Page 1 of 10

Request for Transparency

PostPosted: April 30th, 2015, 8:55 am
by -BY
Another LDC ended and the drama knocks, pleading people to finally let it in.
Going by the chat discussions and very soon, also the topic responses, there really is something off with the current judging system.
I'm myself requesting a change, people actually might be able to agree on.

It's in fact pretty simple. When the judges are done with their work, they should contact each other and spend a bit of time on discussing their judgings.
Doing everything anonymous while planting bombs, waiting for the results to explode are definitely not the way to go. Never was, never are and never will be.
I'm not talking about everyone going for uniform scores. But really extreme differences between the scores shall get evened out. There has been no single moment in the entire LDC history, in which these differences have been justified. You may call it subjective. But it's in fact people blindly hating, for whatever reasons. While we're at it, you might also compare all levels to each other in that final discussion, wondering if you actually find out that specific levels should get a bit of a lower/higher score in general. These serious discussions should also help everyone reflecting on your own thoughts.
Maybe you will find out that you have been biased without proper noticing it in the end.

So yeah. I'm at a point I cannot keep watching this anymore. Let's discuss about this in all seriousness and let's see if we can implement this in the future LDC's.

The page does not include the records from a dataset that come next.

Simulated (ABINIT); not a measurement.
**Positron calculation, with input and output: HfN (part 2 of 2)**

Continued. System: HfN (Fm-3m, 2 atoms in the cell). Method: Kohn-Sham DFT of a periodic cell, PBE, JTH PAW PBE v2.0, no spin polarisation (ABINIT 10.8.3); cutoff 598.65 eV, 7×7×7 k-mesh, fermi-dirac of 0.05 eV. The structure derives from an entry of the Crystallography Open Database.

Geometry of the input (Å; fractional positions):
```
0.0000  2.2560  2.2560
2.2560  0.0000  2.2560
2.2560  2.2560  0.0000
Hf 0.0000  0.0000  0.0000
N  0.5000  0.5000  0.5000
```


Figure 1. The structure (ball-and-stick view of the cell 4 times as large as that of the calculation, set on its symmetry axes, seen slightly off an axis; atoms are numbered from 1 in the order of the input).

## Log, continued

Re: Request for Transparency

PostPosted: April 30th, 2015, 9:10 am
by Venexis
Just said this in IRC, but as a backup, I would love to see this become the norm.

My biggest worry was of not being consistent- I could forgive myself even if nobody else did if I had rated every single level, but that wasn't the case, and I've been known to be a bit more strict than the average in the past. The most stressful part was that one of my scores would fall well outside the "acceptable range" as defined by full judges, and... it kinda happened. I rated MK's level significantly harsher than any other judge, and MoD's/SK's half a point better than anyone else.

I guess when you break it down those gaps aren't that significant compared to levels like CY's, who was affected by nearly 1.5 points, but... it'd definitely be cool to communicate freely with other judges, if not participants (I think there are merits for this too, did I totally miss the point of an abstract level like MKs? Never gonna know for sure unless I talk to the creator), as I at least encountered a significant amount of difficulty trying to not unintentionally ♥♥♥♥ up a score by rating as I typically would as a full judge.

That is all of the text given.